Tamminen is right. When a dog sees a cat, the only thing it's conscious of is the cat and not its visual cat-impressions.RJG wrote: ↑January 1st, 2019, 8:46 pmNot so. If dogs are conscious, then they can only be conscious of their 'experiences', or in this case, their visual and olfactory sensory reactions (which in turn are presumably caused by the 'real' food itself).Tamminen wrote:I think dogs are not conscious of their experiences, but they are conscious of food and such things.
You're wrong, especially because the subjective appearance of an object is not what is perceived. What is perceived is the object itself and not its appearance.
"When you see the object, you experience the object as causing your experience of it. This is even more obvious in the case of touch: when you run your hand along the top of the table, you experience the sensation in your hand as being caused by the pressure on the surface of the table.
In normal conscious perceptual experiences, you cannot have the perceptual experience without its seeming to you that what you are perceiving is the cause of your experience. Think of hearing a sudden loud noise or smelling an unpleasant smell or bumping into something in the dark or any number of other cases. In every case, when you have the subjective event in your subjective perceptual field, you experience it as being caused by the very thing you are perceiving, even though you cannot identify the thing, even though you do not know what exactly you are hearing, smelling, or bumping into. This is one the keys, and in a way the main key, to understanding the formation of the intentionality of perceptual experience."

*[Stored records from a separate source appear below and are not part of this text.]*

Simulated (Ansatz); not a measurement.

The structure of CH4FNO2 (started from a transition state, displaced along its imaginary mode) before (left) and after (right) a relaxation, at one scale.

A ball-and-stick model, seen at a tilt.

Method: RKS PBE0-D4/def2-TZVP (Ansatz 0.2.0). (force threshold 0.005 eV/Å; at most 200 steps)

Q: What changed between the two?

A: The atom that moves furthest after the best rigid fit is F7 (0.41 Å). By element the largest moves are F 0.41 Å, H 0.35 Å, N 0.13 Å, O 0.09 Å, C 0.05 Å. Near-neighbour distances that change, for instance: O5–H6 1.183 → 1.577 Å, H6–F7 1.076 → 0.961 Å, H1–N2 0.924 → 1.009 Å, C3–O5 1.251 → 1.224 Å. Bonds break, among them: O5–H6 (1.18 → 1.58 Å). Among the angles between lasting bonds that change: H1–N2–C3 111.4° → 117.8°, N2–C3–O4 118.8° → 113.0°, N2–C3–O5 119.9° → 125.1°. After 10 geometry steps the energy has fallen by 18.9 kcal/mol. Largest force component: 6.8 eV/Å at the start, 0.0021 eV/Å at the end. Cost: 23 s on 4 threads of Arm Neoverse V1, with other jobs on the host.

(Searle, John R. Seeing Things As They Are: A Theory of Perception. New York: Oxford University Press, 2015. pp. 61+63)
I agree that subjects are material objects (bodies or organisms), but it is not the case that all my sensations are bodily sensations, i.e. sensory appearances of my own body (or parts thereof). There is a difference between perceptual consciousness/awareness of one's own body and perceptual consciousness/awareness of other bodies (or things or events).